We even went out to visit the iceberg that you have probably seen in a lot of my landscape shots from station. The winter crew named this berg "Old Faithful" and it was really fun to see it from close-up.





Thursday, December 19, 2019

The Bahia

In 1989, the Argentinian supply vessel The Bahia Paraiso ran aground within sight of Palmer Station and ultimately sunk. Thanks to the proximity of Palmer and the relative ease of rescue operations, there were no fatalities in the shipwreck. But the oil spilled as a result is considered the greatest single-event ecological disaster in Antarctic history. Despite three decades and remediation efforts, the wreckage (which is completely underwater except at low tides) still continues to leak the occasional drop of oil onto the ocean's surface here.

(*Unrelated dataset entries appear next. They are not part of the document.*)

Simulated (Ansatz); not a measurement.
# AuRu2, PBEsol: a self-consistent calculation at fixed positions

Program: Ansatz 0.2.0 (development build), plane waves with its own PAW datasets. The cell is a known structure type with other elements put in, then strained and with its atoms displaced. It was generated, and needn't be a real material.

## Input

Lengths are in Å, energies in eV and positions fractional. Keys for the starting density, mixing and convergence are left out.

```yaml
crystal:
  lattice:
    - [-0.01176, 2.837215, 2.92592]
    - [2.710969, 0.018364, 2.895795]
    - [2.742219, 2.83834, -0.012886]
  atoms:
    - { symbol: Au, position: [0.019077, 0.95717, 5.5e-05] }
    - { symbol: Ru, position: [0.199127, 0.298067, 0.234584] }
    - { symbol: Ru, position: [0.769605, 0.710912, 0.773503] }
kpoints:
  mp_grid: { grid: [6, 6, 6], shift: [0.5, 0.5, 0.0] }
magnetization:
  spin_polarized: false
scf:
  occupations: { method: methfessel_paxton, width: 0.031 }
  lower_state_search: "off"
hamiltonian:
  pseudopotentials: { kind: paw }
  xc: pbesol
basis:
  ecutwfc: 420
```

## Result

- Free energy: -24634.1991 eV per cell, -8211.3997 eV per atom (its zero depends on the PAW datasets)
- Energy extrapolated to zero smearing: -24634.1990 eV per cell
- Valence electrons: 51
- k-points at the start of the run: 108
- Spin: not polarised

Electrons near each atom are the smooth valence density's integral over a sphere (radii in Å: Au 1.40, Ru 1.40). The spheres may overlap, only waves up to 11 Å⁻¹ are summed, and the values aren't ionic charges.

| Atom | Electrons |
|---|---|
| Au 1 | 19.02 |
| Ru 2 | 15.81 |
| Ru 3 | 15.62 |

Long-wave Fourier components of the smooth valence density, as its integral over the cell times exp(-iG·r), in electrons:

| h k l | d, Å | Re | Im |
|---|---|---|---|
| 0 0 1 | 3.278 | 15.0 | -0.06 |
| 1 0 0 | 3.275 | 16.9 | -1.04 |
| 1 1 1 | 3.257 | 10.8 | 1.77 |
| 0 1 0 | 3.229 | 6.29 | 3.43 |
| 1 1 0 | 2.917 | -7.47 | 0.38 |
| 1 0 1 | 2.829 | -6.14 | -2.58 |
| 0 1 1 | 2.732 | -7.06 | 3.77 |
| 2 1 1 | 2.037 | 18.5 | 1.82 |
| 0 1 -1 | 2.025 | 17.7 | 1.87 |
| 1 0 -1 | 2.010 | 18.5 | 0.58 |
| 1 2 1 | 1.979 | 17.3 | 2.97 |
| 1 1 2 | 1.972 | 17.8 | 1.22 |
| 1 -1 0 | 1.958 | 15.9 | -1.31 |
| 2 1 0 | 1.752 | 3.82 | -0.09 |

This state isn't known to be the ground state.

On our first day of full rec boating, where I got to go out as part of a group of 10 for like three hours. It was a totally gorgeous day, and we started out at low tide, when the metal hull of the overturned shipwreck was visible even from station. The ship was over 400ft long, so we were still this far away from the part of the wreckage breaking  the surface of the water...


...and yet when we looked straight down into the water we could see the ship's props shimmering below.


Crazy to see the wreckage upclose! And to imagine see the actual event of the ship striking rock and beginning to sink. Would have been amazing to see, but of course nothing we hope will ever happen again. The oil spill decimated the cormorant population on nearby Cormorant Island, and it still has not recovered.



Monday, December 16, 2019

Bonaparte

Finally, the weekend before Thanksgiving, the sea ice got blown out from around station and the boats were able to hit the water. Palmer's research is marine-focused, and there are a half-dozen scientists here who have been waiting out the sea ice so they can get out in boats to collect samples, count birds, and so on. But since there are boats, we can also use them for recreation purposes when the scientists don't need them...or if they don't need all the seats. 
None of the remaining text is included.